Today marks the International Day for the Elimination of Sexual Violence in Conflict, proclaimed in 2015 by the United Nations General Assembly due to the scale of this crime across the globe. This not only concerns countries undergoing conflict, but also those struggling with the legacy of past violence as the consequences of such crimes are permanent for survivors and society.
The scale of this hideous crime during the conflict in Bosnia and Herzegovina prompted the International Criminal Tribunal for the Former Yugoslavia to recognize sexual violence as a weapon of war and ethnic cleansing. Sexual violence mainly targeted women and girls, but also men and boys.
It is estimated that more than 20,000 women, girls, men and boys were subjected to sexual violence and the number is likely much higher. As for all conflicts, we will never know the exact number of victims – some were killed and many survivors would never speak due to the trauma and stigmatization.
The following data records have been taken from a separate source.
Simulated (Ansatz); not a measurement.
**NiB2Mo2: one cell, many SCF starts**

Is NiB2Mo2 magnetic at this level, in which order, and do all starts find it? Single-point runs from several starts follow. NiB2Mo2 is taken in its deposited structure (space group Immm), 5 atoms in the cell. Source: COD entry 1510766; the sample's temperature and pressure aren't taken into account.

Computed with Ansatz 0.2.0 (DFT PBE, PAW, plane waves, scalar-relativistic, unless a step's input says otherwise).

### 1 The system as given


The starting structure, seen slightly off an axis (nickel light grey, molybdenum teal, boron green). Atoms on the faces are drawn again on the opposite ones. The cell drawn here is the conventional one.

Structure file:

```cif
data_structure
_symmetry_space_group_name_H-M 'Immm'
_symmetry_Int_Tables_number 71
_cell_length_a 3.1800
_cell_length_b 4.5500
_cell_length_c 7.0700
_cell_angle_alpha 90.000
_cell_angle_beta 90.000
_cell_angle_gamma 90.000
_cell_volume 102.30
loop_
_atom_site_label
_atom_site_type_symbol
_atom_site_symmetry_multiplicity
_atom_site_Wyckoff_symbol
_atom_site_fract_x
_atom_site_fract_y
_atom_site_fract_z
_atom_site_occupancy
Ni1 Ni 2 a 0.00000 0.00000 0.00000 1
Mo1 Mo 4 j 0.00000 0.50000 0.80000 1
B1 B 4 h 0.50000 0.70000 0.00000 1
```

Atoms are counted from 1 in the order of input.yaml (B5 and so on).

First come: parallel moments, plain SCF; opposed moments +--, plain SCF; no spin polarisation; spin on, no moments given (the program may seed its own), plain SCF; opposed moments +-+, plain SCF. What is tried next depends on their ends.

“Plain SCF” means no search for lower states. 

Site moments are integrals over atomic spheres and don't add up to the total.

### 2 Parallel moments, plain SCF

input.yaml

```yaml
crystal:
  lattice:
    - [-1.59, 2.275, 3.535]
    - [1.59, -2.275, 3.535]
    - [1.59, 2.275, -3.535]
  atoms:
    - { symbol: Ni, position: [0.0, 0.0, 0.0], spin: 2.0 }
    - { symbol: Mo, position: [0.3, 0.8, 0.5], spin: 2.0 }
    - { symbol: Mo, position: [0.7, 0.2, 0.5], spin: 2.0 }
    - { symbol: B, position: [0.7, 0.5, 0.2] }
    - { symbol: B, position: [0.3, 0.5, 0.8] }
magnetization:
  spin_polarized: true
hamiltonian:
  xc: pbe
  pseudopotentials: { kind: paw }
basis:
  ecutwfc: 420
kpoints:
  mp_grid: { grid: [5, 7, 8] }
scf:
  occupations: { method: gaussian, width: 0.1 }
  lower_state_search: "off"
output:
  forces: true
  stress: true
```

Some towns in Bosnia and Herzegovina are gruesomely associated with systematic, mass sexual violence. It is incomprehensible that survivors continue to still be ignored, dehumanized, and stigmatized, while war criminals continue to be glorified. Authorities at all levels must pay tribute to the memory of victims and to survivors but also ensure reparations.
United Nations human rights treaty bodies have issued recommendations to the State of Bosnia and Herzegovina to ensure access to justice and reparations for victims of sexual violence perpetrated during the conflict. These include the Committee against Torture the Committee on the Elimination of Discrimination against Women, the Human Rights Committee, the Committee on Economic, Social and Cultural Rights.
Yet, almost thirty years after the end of the conflict, the majority of survivors have not obtained justice and reparation and continue to live with the physical and psychological consequences of the unspeakable crimes they suffered. Children born out of rape committed during the conflict have also been experiencing stigmatization and a whole range of obstacles.
As noted by the United Nations Secretary-General in his last report to the Security Council on conflict-related sexual violence, insufficient progress has been made in issuing reparations.Survivors who have sought justice have faced inconceivable ordeals. It is unacceptable that those who initiated civil proceedings in order to receive compensation in the Republika Srpska entity are ordered to pay court fees if they lose their cases, and that this involves seizing their assets, including social benefits.
The United Nations Special Rapporteur on the promotion of truth, justice, reparations and guarantees of non-recurrence, Mr. Fabian Salvioli, expressed concern that this situation prolongs the stigmatization and economic marginalization of survivors .
As Bosnia and Herzegovina marks its 30th year as the United Nations Member State, all relevant authorities must ensure reparation and rehabilitation for survivors of sexual violence perpetrated during the conflict and children born out of rape during that period. This is essential for a society to heal.